A cargo ship unloads at the Port of New York & New Jersey.
A cargo ship unloads at the Port of New York & New Jersey.

New Jersey’s lawmakers and governor have acted to eliminate fees at the Port of New York & New Jersey, but shipping companies must continue to pay the fees until New York approves similar legislation.

Gov. Chris Christie signed into law a bill from the New Jersey Legislature that kills the cargo facility fee, which was introduced in 2011.

“This legislation goes a long way in ensuring that the Port of New York & New Jersey remains competitive with ports across the country,” said Doug Morgante, Maersk Line’s director of state government relations, in a news release.

Maersk officials said in May 2013 that the company was not passing the fee on to customers. However, if it was, one large fresh fruit importer who brings produce to the U.S. from South Africa would have faced an additional $7,400 in charges in 2012, they said.

Morgante said the Maersk Line is not passing along the fee because it would cost more to pay for the staff time to process the paperwork for the carrier’s “thousands of customers” than the fee costs.

The Port Authority of New York & New Jersey became the only port agency in the U.S. to impose a cargo facility fee on all containers, including empties, when it enacted the charges, according to a complaint filed with the Federal Maritime Commission.
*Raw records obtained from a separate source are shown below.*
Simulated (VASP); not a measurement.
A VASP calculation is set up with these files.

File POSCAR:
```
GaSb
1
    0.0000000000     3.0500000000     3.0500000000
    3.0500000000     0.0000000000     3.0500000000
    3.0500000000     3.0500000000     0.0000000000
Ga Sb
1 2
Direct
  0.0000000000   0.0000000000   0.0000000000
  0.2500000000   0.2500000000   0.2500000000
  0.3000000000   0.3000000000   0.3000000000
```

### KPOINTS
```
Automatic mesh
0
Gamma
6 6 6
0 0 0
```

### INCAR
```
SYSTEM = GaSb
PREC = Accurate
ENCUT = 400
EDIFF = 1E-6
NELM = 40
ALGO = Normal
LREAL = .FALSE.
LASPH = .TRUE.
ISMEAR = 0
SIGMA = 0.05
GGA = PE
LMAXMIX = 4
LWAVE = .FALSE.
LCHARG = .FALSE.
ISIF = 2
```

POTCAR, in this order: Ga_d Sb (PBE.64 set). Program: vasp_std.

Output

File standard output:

The fee is $4.95 for 20-foot containers, $9.90 for 40-containers, and $1.11 per unit for vehicle cargo. Maersk officials said in their news release it is costing their company about $3.5 million annually.

In New York, state Sen. Michael Ranzenhofer has introduced legislation to kill the fee. Senate bill 6156 has been in the New York Senate’s Transportation Committee since Jan. 8.

The case challenging the fees, filed with the Federal Maritime Commission by nine container ship lines in 2011, is pending.